4. **Docker discovery metrics:** If Docker auto-discovery is enabled, expose counters for container add/remove events and failures so operators can trace missing backends to discovery issues.
## Pre-release metric backlog Tracing is optional and enabled only when OTLP export is configured. When active:
Prior to GA, we recommend landing the following high-value instruments:
* **Bootstrap latency:** `newt_site_registration_latency_seconds` histogram emitted around the initial Pangolin registration HTTP call to detect slow control-plane responses.
* **Session duration:** `newt_websocket_session_duration_seconds` histogram recorded when a WebSocket closes (result + reason) to quantify stability.
* **Heartbeat lag:** `newt_ping_roundtrip_seconds` histogram from ping/pong monitors to capture tunnel health, complementing the heartbeat gauge.
* **Proxy accept errors:** `newt_proxy_accept_errors_total` counter keyed by protocol/reason to surface listener pressure distinct from data-plane drops.
* **Discovery events:** `newt_discovery_events_total` counter with `action` (`add`, `remove`, `error`) and `source` (`docker`, `file`) to audit service inventory churn.
Implementing the above will round out visibility into control-plane responsiveness, connection stability, and discovery health while preserving the existing low-cardinality discipline. - The admin HTTP mux is wrapped with `otelhttp.NewHandler`, producing spans for
`/metrics` and `/healthz` requests.
- The WebSocket dial path creates a `ws.connect` span around the gRPC-based handshake.
No other subsystems currently create spans, so data-plane operations, blueprint fetches,
Docker discovery, and WireGuard reconfiguration happen without trace context.

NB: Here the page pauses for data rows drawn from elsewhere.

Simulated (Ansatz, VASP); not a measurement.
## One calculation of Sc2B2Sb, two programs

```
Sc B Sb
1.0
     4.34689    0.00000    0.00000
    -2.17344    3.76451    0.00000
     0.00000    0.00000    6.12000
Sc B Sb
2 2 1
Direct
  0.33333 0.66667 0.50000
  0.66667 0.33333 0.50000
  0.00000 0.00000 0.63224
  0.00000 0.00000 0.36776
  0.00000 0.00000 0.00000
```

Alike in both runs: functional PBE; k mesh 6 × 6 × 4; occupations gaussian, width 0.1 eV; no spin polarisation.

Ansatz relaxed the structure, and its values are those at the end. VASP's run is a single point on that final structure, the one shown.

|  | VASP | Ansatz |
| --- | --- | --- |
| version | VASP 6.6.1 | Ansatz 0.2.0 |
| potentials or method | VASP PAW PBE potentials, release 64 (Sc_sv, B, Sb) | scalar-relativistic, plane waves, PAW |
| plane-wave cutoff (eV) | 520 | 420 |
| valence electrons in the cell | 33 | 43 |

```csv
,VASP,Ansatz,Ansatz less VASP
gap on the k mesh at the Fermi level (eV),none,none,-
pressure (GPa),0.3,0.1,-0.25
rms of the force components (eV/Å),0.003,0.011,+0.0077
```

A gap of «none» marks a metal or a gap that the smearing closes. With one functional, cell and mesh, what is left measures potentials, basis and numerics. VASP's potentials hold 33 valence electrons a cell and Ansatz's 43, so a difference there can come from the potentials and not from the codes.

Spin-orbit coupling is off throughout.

## Guideline & best-practice alignment
The implementation adheres to most OTel Go recommendations:
- **Naming & units** Every instrument follows the `newt_*` prefix with `_total`
suffixes for counters and `_seconds`/`_bytes` unit conventions. Histograms are
registered with explicit second-based buckets.
- **Resource attributes** Service name/version and optional `site_id`/`region`
populate the `resource.Resource` and are also injected as metric attributes for
compatibility with Prometheus queries.
- **Attribute hygiene** A single attribute filter (`sdkmetric.WithView`) enforces
the allow-list of label keys to prevent accidental high-cardinality emission.
- **Runtime metrics** Go runtime instrumentation is enabled automatically through
`runtime.Start`.
- **Configuration via environment** `telemetry.FromEnv` honours `OTEL_*` variables
alongside `NEWT_*` overrides so operators can configure exporters without code
changes.
- **Shutdown handling** `Setup.Shutdown` iterates exporters in reverse order to
flush buffers before process exit.
## Adjustments & improvements
The review identified a few actionable adjustments:
1. **Record registration failures** `newt_site_registrations_total` is currently
incremented only on success. Emit `result="failure"` samples whenever Pangolin
rejects a registration or credential exchange so operators can alert on churn.
2. **Surface config reload failures** `telemetry.IncConfigReload` is invoked with
`result="success"` only. Callers should record a failure result when blueprint
parsing or application aborts before success counters are incremented.
3. **Harmonise restart count behaviour** `newt_restart_count_total` increments only
when build metadata is provided. Consider moving the increment out of
`RegisterBuildInfo` so the counter advances even for ad-hoc builds without version
strings.
4. **Propagate contexts where available** Many emitters call metric helpers with
`context.Background()`. Passing real contexts (when inexpensive) would allow future
exporters to correlate spans and metrics.
5. **Extend tracing coverage** Instrument critical flows such as blueprint fetches,
WireGuard reconfiguration, proxy accept loops, and Docker discovery to provide end
to end visibility when OTLP tracing is enabled.
## Metrics to add before release
Prioritised additions that would close visibility gaps:
1. **WebSocket disconnect outcomes** A counter (e.g., `newt_websocket_disconnects_total`)
partitioned by `reason` would complement the existing connect latency histogram and
explain reconnect storms.
2. **Keepalive/heartbeat failures** Counting ping timeouts or heartbeat misses would
make `newt_site_last_heartbeat_seconds` actionable by providing discrete events.
3. **Proxy connection lifecycle** Add counters/histograms for proxy accept events and
connection durations to correlate drops with load and backlog metrics.
4. **Blueprint/config pull latency** Measuring Pangolin blueprint fetch durations and
HTTP status distribution would expose slow control-plane operations.
5. **Certificate rotation attempts** Complement `newt_cert_rotation_total` with a
duration histogram to observe slow PKI updates and detect stuck rotations.
These metrics rely on data that is already available in the code paths mentioned
above and would round out operational dashboards.
## Tracing wishlist
To benefit from tracing when OTLP is active, add spans around:
- Pangolin REST calls (wrap the HTTP client with `otelhttp.NewTransport`).
- Docker discovery cycles and target registration callbacks.
- WireGuard reconfiguration (interface bring-up, peer updates).
- Proxy dial/accept loops for both TCP and UDP targets.
Capturing these stages will let operators correlate latency spikes with reconnects
and proxy drops using distributed traces in addition to the metric signals.